Thomas Piketty and Steven Rendall

A New York Times Book Review Editors’ Choice

A Public Books Best Book of the Year

“A profound and optimistic call to action and reflection. For Piketty, the arc of history is long, but it does bend toward equality. There is nothing automatic about it, as citizens, we must be ready to fight for it, and constantly (re)invent the myriad of institutions that will bring it about. This book is here to help.”

―Esther Duflo

“A sustained argument for why we should be optimistic about human progress…[Piketty] has laid out a plan that is smart, thoughtful, and motivated by admirable political convictions.”

―Gary Gerstle, Washington Post

“Thomas Piketty helped put inequality at the center of political debate. Now, he offers an ambitious program for addressing it…This is political economy on a grand scale, a starting point for debate about the future of progressive politics.”
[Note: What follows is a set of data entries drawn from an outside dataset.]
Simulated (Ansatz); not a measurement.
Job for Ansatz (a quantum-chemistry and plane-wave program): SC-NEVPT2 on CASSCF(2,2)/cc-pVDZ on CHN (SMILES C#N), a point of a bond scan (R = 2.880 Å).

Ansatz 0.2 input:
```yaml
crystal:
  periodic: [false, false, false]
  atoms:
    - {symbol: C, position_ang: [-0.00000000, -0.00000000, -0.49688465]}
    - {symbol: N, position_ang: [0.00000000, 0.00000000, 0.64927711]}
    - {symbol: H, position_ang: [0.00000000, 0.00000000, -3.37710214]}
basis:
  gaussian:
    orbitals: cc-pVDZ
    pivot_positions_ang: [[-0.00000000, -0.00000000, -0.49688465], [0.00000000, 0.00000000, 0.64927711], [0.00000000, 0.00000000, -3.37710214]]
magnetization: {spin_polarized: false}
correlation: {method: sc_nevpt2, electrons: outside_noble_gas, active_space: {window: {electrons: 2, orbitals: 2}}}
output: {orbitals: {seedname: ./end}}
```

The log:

―Michael J. Sandel, author of The Tyranny of Merit

“[Piketty] argues that we’re on a trajectory of greater, not less, equality and lays out his prescriptions for remedying our current corrosive wealth disparities.”

―David Marchese, New York Times Magazine

It’s easy to be pessimistic these days. We know that inequality has increased dramatically over the past two generations. Its ravages are increasingly impossible to ignore. But the grand sweep of history gives us reasons for hope. In this short and surprisingly optimistic history of human progress, the world’s leading economist of inequality shows that over the centuries we have been moving, fitfully and inconsistently but inexorably, toward greater equality.

Thomas Piketty guides us through the seismic movements that have made the modern the birth of capitalism, the age of revolution, imperialism, slavery, two world wars, and the building of the welfare state. He shows that through it all, societies have moved toward a more just distribution of income and assets, reducing racial and gender inequalities and offering greater access to health care, education, and the rights of citizenship. To keep moving, he argues, we need to commit to legal, social, fiscal, and educational systems that can make equality a lasting reality, while resisting the temptations of cultural separatism. At stake is the quality of life for billions of people. We know we can do better. But do we dare?